Poverty or low disposable income often results in an inadequate environment and not only for the obvious lack of resources such as books, pens and paper. Damp housing can have severe effects on health resulting in lower school attendance rates, or low concentration levels if child is often feeling unwell. Not having an allocated area to study is also an important factor. Kellet and Dar (2007) discovered that in low income areas where housing was cramped, children claimed that ‘Television was a distraction from homework because of the noise… Other distractions in the home environment were smoking, swearing, banging and loud music.
‘ Also that homework clubs were vital to the success of children from disadvantaged families. This study was performed by children, with the guidance and research techniques of sociologists, there for it is perceived as having a deeper and more honest insight in to children’s issues. Other class factors resulting in underachievement may be less obvious. Values differ between class perspectives and affect a child’s motivation. Bowes et al (1990, p119) states that working class children are more likely to leave school as soon as they can, to find a steady job.

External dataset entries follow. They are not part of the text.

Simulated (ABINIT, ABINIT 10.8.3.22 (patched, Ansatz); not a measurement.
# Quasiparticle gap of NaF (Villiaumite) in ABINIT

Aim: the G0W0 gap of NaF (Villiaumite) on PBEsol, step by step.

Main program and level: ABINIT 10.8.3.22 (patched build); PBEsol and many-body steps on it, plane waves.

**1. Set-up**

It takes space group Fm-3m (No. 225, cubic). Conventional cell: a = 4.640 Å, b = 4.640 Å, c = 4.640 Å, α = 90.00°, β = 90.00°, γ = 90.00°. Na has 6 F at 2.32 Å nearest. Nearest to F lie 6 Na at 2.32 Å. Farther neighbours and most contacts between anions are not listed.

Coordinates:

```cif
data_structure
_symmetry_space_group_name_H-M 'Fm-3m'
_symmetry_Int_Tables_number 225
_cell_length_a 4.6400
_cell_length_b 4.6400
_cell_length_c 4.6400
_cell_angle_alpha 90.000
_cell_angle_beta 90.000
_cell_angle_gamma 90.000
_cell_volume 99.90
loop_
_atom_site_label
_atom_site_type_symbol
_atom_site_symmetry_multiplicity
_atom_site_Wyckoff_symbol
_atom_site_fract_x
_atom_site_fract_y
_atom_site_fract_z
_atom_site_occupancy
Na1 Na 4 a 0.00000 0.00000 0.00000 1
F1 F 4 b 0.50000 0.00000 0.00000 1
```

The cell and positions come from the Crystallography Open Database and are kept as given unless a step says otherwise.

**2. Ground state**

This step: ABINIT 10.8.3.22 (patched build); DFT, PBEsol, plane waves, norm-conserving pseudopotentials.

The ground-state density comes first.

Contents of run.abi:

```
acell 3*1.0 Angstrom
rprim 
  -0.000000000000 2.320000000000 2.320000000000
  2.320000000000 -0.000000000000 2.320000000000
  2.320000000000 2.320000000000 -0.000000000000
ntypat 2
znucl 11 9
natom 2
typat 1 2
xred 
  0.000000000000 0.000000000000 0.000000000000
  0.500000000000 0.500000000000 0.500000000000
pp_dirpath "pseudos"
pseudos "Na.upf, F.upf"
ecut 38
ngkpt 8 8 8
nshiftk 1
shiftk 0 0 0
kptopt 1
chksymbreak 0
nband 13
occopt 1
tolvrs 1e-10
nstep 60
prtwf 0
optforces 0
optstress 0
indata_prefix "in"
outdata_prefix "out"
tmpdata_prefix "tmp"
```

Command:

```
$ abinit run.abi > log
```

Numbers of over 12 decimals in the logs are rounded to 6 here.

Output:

‘ Where as the middle class value differed gratification and ‘Socialise their children in to wanting to remain in education in the hope of a better job when they do leave. ‘ This was confirmed by the Child Development survey, which found middle class students staying on at school and achieving better examination results. The Home and The school study (1964) found that ‘the degree of parent’s interest in their children’s education was the single, most important factor affecting attainment. ‘ (Haralambos et al, 2004, p102). It found that ‘Middle class parents visited school more…
and were generally more interested in their child’s education. ‘ It also states that ‘an upper middle class child was five times more likely to get in to grammar school than a child from the lower working class. ‘ Further more ‘most of the working class pupils who were successful, came from homes where the mothers were “sunken middle class. ” They wanted their children to do well and ‘expressed much parental interest,’ Bowes et al (1990, p119). This is because parental interest not only has a direct affect on the motivations and values of a child, but also on the school environment.
Middle class parents, who often have more spare time and disposable income to invest in fundraising and extra curricular activities, can raise the standards of a school immeasurably. Making school a fun place to be, that is enjoyed by all the family, creates the positive learning environment that children thrive in. Quite understandably most working class parents are to busy “earning a crust” to find the time and energy to invest in such endeavors and as such adopt an “Education is the schools job” attitude.
It is also understood that language has had a negative affect on the working class’s academic attainment. Professor Basil Bernstein has shown that the middle and lower classes use different patterns of speech. He called these patterns linguistic codes. According to Bernstein, most middle class children have been socialised in both restricted and elaborate codes, and are fluent in each. Whereas working class children are limited to the restricted code. Since teachers tend to be middle class and use the elaborate code, working class pupils are placed at a distinct disadvantage.
There is also explanation for underachievement to be found in the “hidden curriculum” of a working class teacher, that is the subliminal messages he passes to children without intention. The cultural depravation theory states that children in the bottom classes are ‘deprived of important values, attitudes, experiences and skills which are essential to educational success,’ (Haralambos et al, 2004, p102). This has been strongly criticised and there is evidence that if class differences in culture exist, they are slight and of little significance.